Extreme-cleanup specialist Matt Paxton and his employees never know what they might find when they enter a client's home.

EXTREME-cleanup specialist Matt Paxton and his employees never know what they might find when they enter a client's home.

Lots of trash, sure, but there may be valuables hiding in there as well.

"We've found $1,000 in change in just about every house," he said. "The coolest thing we found was a box of love letters from this lady's husband during World War II. And we found a couple of deeds to a ranch in a house in Dallas."

One of his favorite hoarders was the Wildwood man who had amassed some 20,000 vintage pinball machines.

But, given the nature of the disorder, it's more likely that what they'll encounter is disgusting, vile and even dangerous.

Paxton once worked at a house that was filled with child pornography, for example.

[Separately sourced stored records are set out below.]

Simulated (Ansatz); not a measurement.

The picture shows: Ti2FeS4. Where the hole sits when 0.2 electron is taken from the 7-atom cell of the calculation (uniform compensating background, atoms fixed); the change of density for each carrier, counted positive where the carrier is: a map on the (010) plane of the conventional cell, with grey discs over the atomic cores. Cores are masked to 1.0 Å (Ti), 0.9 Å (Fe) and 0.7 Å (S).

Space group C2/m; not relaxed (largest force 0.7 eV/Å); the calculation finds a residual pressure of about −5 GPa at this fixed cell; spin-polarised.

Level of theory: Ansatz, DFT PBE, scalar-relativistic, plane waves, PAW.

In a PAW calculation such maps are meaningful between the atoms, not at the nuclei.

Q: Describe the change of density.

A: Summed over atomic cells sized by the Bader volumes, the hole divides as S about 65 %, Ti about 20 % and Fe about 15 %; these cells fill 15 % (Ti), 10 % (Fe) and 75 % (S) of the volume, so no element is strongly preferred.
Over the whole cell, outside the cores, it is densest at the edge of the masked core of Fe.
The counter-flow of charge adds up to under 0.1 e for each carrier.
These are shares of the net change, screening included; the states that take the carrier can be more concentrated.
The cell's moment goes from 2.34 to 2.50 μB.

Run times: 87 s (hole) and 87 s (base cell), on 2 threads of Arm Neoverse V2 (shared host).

And animals - dead or alive - are a likely possibility.

One hundred parrots.

Three hundred live cats.

Sixty dead ones. In a refrigerator.

Then there were the "bloodied, screaming" rats discovered scampering under hundreds of bottles he and his workers had stepped on and broken.

But the grossest by-product in Paxton's view is human waste. He's removed nine tons of used adult diapers from a home. And contemplated a 15,000-gallon stash of a woman's own urine.

Given all this, Matt, is it hard to keep employees?

Not at all, he said. "The guys who do this job, love it."